Fighting the regression

Signal in the data

THE CHALLENGE: REGRESSION TO THE MEAN

Over the last few weeks, I carved out time to work on a small time series model, aiming to predict data usage. The journey began with a core challenge: the data was highly skewed and concentrated, seemingly random within a tight normal range. Extreme density around the mean value turned model building into a battle to justify its value, as even basic statistics – like averaging over months – seemed almost as effective. In short, regression to the mean was our enemy, as the data seemed devoid of useful variability.

PRE-PROCESSING FOR SIGNAL

As with any ML problem, pre-processing was vital, and here I learned a few key lessons. Due to the data’s commercial sensitivity, I can’t reveal specifics, but the extreme density around the mean value meant that simply sampling data to dilute the concentration didn’t help. It remained challenging for the model to capture any pattern.

Given a 24-month time span, I experimented with windowing techniques, such as rolling averages and peak-value extractions. A major decision lay in defining the target value. Initially, I tried using a derived combination of two columns to create a single normalized number for deployment. Unfortunately, this didn’t capture the effect we were hoping for as well as using an absolute column value. Eventually, I settled on using an LSTM and applying rolling averages and peak values within specific windows, which enabled some capture of temporal patterns.

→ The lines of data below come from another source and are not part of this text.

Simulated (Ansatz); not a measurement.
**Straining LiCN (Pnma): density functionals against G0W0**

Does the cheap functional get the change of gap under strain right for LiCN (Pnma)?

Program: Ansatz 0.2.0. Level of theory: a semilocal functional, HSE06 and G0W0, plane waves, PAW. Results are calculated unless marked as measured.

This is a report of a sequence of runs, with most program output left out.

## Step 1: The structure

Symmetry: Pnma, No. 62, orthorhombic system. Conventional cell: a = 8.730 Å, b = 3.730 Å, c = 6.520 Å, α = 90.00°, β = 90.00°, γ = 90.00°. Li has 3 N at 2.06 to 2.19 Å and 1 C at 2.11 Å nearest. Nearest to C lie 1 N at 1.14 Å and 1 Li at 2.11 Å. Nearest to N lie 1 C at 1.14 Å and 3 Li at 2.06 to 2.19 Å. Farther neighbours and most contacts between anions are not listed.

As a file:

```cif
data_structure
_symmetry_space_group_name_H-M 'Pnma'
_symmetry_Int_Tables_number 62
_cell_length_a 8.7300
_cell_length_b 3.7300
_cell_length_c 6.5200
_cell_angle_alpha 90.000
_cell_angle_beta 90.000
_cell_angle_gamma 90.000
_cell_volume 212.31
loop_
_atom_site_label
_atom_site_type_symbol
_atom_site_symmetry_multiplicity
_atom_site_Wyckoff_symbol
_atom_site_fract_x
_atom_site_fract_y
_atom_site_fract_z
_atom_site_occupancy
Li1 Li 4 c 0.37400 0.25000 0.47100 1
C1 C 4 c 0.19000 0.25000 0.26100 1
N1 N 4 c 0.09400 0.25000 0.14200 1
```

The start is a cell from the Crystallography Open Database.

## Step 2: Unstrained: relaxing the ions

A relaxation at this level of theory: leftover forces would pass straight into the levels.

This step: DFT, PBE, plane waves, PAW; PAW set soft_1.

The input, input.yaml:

The takeaway here? Don’t settle too early on a target, assuming domain-normalized values are the only option. Sometimes, a straightforward approach can yield more insight.

WHICH MODEL TO USE?

I’m writing this before any production deployment, while the pain of trial and error is still fresh. The model itself may still evolve from the current LSTM. Initially, I tried an XGBoost hybrid for its robustness with sparse data, but it, too, fell prey to the narrow range of predictions. An ensemble architecture followed, designed to handle each main data area individually, but it also struggled with the tight range.

An early attempt with a transformer model didn’t yield much, although since then, I’ve refined the training data, so a revisit may be worth it. For now, the LSTM’s ability to highlight temporal patterns, combined with engineered features, has managed to surface some signals in the data.

CUSTOM LOSS FUNCTIONS

For a couple of days, I focused on custom loss functions, aiming to pull predictions away from the mean. The goal was to exaggerate variance, capturing spikes or dips that generic loss functions were ignoring. Below is an early iteration of this work, where predictions are “stretched” from the mean. I also experimented with a quantile loss function, though the result remained underwhelming.

class WeightedMSELoss(nn.Module):

def __init__(self, base_weight=1.0, prob_weight=2.0, stretch_factor=1.2):
    super(WeightedMSELoss, self).__init__()
    self.base_weight = base_weight
    self.prob_weight = prob_weight
    self.stretch_factor = stretch_factor

def forward(self, predictions, targets, temporal_weights):
    mean_pred = torch.mean(predictions)
    mean_target = torch.mean(targets)
    stretched_preds = mean_pred + (predictions - mean_pred) * self.stretch_factor
    weights = self.base_weight + (temporal_weights * self.prob_weight)
    deviation_weight = 1.0 + torch.abs(targets - mean_target) / mean_target
    weights = weights * deviation_weight
    return torch.mean(weights * (stretched_preds - targets) ** 2)

OPTIMIZING TRAINING EPOCHS

With the development pipeline in place, I focused on training configurations. The model generalized well early on, but I assumed lower loss scores meant more training was beneficial. Here’s where I went wrong. Post-analysis showed I was overtraining; five epochs sufficed! This underscored the importance of ongoing evaluation instead of assuming that lower loss always equals better predictions.

RESULTS AND INSIGHTS

A final adjustment involved grouping predictions, which helped reduce noise in practical applications and better aligned with the use case. Visualizing grouped predictions against actual results, with standard deviation bands in the background, provided valuable insights into the model’s reactions. However, without a set of ‘evals’ for accepted prediction ranges, further fine-tuning will likely be needed. Running more experiments programmatically will help expose model weaknesses.